Note the use of single ticks in the assignment to script, which means that it's taken literally, without variable expansion or any other form of interpretation.

The repo command can't care what kind of quotes it gets. If you need parameter expansion, use double quotes. If that means you wind up having to backslash a lot of stuff, use single quotes for most of it, and then break out of them and go into doubles for the part where you need the expansion to happen.
repo forall -c 'literal stuff goes here; '"stuff with $parameters here"' more literal stuff'
Explanation follows, if you're interested.
When you run a command from the shell, what that command receives as arguments is an array of null-terminated strings. Those strings may contain absolutely any non-null character.
But when the shell is building that array of strings from a command line, it interprets some characters specially; this is designed to make commands easier (indeed, possible) to type. For instance, spaces normally indicate the boundary between strings in the array; for that reason, the individual arguments are sometimes called "words". But an argument may nonetheless have spaces in it; you just need some way to tell the shell that's what you want.
You can use a backslash in front of any character (including space, or another backslash) to tell the shell to treat that character literally. But while you can do something like this:
reply=\”That\'ll\ be\ \$4.96,\ please,\"\ said\ the\ cashier
...it can get tiresome. So the shell offers an alternative: quotation marks. These come in two main varieties.
Double-quotation marks are called "grouping quotes". They prevent wildcards and aliases from being expanded, but mostly they're for including spaces in a word. Other things like parameter and command expansion (the sorts of thing signaled by a $) still happen. And of course if you want a literal double-quote inside double-quotes, you have to backslash it:
reply="\"That'll be \$4.96, please,\" said the cashier"
Single-quotation marks are more draconian. Everything between them is taken completely literally, including backslashes. There is absolutely no way to get a literal single quote inside single quotes.
Fortunately, quotation marks in the shell are not word delimiters; by themselves, they don't terminate a word. You can go in and out of quotes, including between different types of quotes, within the same word to get the desired result:
reply='"That'\''ll be $4.96, please," said the cashier'
So that's easier - a lot fewer backslashes, although the close-single-quote, backslashed-literal-single-quote, open-single-quote sequence takes some getting used to.
Modern shells have added another quoting style not specified by the POSIX standard, in which the leading single quotation mark is prefixed with a dollar sign. Strings so quoted follow similar conventions to string literals in the ANSI standard version of the C programming language, and are therefore sometimes called "ANSI strings" and the $'...' pair "ANSI quotes". Within such strings, the above advice about backslashes being taken literally no longer applies. Instead, they become special again - not only can you include a literal single quotation mark or backslash by prepending a backslash to it, but the shell also expands the ANSI C character escapes (like \n for a newline, \t for tab, and \xHH for the character with hexadecimal code HH). Otherwise, however, they behave as single-quoted strings: no parameter or command substitution takes place:
reply=$'"That\'ll be $4.96, please," said the cashier'
The important thing to note is that the single string that gets stored in the reply variable is exactly the same in all of these examples. Similarly, after the shell is done parsing a command line, there is no way for the command being run to tell exactly how each argument string was actually typed – or even if it was typed, rather than being created programmatically somehow.

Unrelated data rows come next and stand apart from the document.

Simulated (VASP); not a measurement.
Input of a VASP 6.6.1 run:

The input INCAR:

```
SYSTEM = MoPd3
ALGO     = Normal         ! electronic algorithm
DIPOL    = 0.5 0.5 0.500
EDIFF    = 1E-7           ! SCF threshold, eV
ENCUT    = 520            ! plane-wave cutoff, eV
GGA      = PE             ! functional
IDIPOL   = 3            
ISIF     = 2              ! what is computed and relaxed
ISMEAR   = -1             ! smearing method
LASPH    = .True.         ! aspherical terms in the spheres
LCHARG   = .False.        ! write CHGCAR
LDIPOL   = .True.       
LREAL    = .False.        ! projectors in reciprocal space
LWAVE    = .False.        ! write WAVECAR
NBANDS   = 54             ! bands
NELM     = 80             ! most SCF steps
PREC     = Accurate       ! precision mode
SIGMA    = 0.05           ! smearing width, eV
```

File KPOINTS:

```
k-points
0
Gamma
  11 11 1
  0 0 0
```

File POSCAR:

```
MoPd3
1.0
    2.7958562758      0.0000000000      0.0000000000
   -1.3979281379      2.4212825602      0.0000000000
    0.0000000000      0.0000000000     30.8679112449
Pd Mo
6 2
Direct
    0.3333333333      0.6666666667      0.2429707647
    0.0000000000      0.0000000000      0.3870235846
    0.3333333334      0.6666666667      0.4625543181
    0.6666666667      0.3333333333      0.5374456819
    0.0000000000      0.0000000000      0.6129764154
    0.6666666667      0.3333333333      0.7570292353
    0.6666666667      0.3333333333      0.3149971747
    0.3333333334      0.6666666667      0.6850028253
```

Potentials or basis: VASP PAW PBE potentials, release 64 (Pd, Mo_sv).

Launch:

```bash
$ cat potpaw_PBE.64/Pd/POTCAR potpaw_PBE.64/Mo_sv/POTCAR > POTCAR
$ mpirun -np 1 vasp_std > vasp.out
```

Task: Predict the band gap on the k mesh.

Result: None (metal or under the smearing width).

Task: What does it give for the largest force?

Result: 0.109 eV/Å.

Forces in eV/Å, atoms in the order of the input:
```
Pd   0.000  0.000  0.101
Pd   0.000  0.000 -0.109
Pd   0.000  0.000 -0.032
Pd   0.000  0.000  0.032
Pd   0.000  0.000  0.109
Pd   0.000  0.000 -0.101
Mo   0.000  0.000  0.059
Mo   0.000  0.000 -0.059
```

Below is what worked for me -
QUOTE="'"
hive -e "alter table TBL_NAME set location $QUOTE$TBL_HDFS_DIR_PATH$QUOTE"

EDIT: (As per the comments in question:)
I've been looking into this since then. I was lucky enough that I had repo laying around. Still it's not clear to me whether you need to enclose your commands between single quotes by force. I looked into the repo syntax and I don't think you need to. You could used double quotes around your command, and then use whatever single and double quotes you need inside provided you escape double ones.

just use printf
instead of
repo forall -c '....$variable'
use printf to replace the variable token with the expanded variable.
For example:
template='.... %s'
repo forall -c $(printf "${template}" "${variable}")

Variables can contain single quotes.
myvar=\'....$variable\'
repo forall -c $myvar

I was wondering why I could never get my awk statement to print from an ssh session so I found this forum. Nothing here helped me directly but if anyone is having an issue similar to below, then give me an up vote. It seems any sort of single or double quotes were just not helping, but then I didn't try everything.
check_var="df -h / | awk 'FNR==2{print $3}'"
getckvar=$(ssh user#host "$check_var")
echo $getckvar
What do you get? A load of nothing.
Fix: escape \$3 in your print function.

Does this work for you?
eval repo forall -c '....$variable'

strange characters when redirecting to file in bash script [duplicate]

This question already has an answer here:
Prevent "echo" from interpreting backslash escapes
(1 answer)
Closed 4 years ago.
I have a bash script that contains lines:
remote_installer_svc_args="$local_cifs_mount/eset-remote-installer.args"
svc_arg_x86="%SYSTEMROOT%\\$(basename $remote_temp_dir)\\$(basename $INSTALLER_BAT)"
svc_arg_x64="%SYSTEMROOT%\\$(basename $remote_temp_dir)\\$(basename $INSTALLER_BAT)"
echo "$svc_arg_x86" > $remote_installer_svc_args
echo "$svc_arg_x64" >> $remote_installer_svc_args
It should produce a file that looks like this (in notepad++ on windows):
instead the file looks like this:
or in vim:
What is wrong with the script? Because when I copy those lines into bash it works, only if I run the script it does produce those strange characters...

You've run into part of the mess of inconsistent behavior that plagues the echo command. Specifically, some versions of echo (in some modes) interpret escape (backslash) sequences in the string they're asked to print. Others don't. When you ask echo to print %SYSTEMROOT%\era_rd_6HbUKJTR\EraAgentInstaller.bat, it might see the \e part and think it's supposed to convert that to the ASCII escape character.
Note that there are two different characters being called "escape" here: The backslash is used by the shell as an escape character, meaning that it and the characters immediately following it have some special meaning. The ASCII escape, on the other hand, is treated as a special character by the terminal (and vim and some other things) in a somewhat similar manner. Since the ASCII escape is a nonprinting character, when notepad++ and vim have to display it, they show some sort of alternate representation ("ESC" or "^]").
Anyway, since echo is inconsistent about its treatment of the backslash character, it's best to avoid it for strings that might contain backslash. Use printf instead (see "Why is printf better than echo?" on unix.se). It's a little more complicated to use, but not too bad. The main things to realize are that the first argument to printf is a "format" string that's used to control how the rest of the arguments are printed, and that unlike echo it doesn't automatically add a newline to the end.
What you want to use is:
printf '%s\n' "$svc_arg_x86" > $remote_installer_svc_args
printf '%s\n' "$svc_arg_x64" >> $remote_installer_svc_args
Or you can simplify it to:
printf '%s\n' "$svc_arg_x86" "$svc_arg_x64" > $remote_installer_svc_args
That first argument, %s\n, says to print a plain string followed by a newline. Backslash escapes in the format string are always interpreted, but strings formatted with the %s format never have escapes interpreted. Note that in the single-command version, the format string gets applied to each of the other two arguments, so each gets a newline at the end, so each winds up on a separate line in the output file.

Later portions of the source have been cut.